The older I become, the more I get the feeling that this world is getting more and more erratic and unpredictable, because the history of nations and their states can make a "180-Grad-Wende" (= "180-degrees-turn") as we say in German and no one can really predict when and how it happens.

I always found it "funny" that the last communist German general secretary, Erich Honecker,


- after his downfall and resignation - went into exile to CHILE !!! The same Chile that was only a few years ago one of the worst right-wing dictatorships of General Pinochet! But at that time, the GDR politically had already turned 180 degrees around and Chile turned 180 degrees around, too.

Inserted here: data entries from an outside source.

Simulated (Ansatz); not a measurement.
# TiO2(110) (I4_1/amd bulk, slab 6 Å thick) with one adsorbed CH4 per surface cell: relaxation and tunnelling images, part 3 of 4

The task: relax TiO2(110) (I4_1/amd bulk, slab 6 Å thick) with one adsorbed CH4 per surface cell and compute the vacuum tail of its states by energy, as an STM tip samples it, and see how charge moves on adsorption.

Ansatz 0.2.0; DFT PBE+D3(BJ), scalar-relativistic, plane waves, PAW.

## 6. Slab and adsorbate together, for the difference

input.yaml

History can move very slowly for decades or even centuries and then suddenly, in only a few hours or days, everything can be overturned by an incredible simple incident, which is in German "der Tropfen, der das Fass zum Überlaufen bringt" (= the drop that makes the keg overflow) !

The peaceful opening of the inner German borders within hours on 9th of November in 1989, between the FRG and the GDR was caused in a second by a mistake of a new GDR-secretary for press relations, "Günter Schabowski",


who was the "worst walking disaster area" ever since for his fellow East-German communists, but the German people as a whole loved him for his silly mistake ever since, because just before his press conference, he got a piece of paper from the new general secretary of the communist government, in which the possibility of free travelling between the two German states should be declared possible, but this was not discussed by the GDR ministers on this day and it was only a suggestion, but no one told this to Mr. Schabowski.
When asked by an Italian journalist in this press conference at 7 p.m., when this possibility of free borders between the both Germanys should "start", Schabowski turned the paper around, could not find anything more written hints and said: "As far as I can tell you, ... as I understood it ... I think ... it is a decision which is valid ... beginning ... right now!"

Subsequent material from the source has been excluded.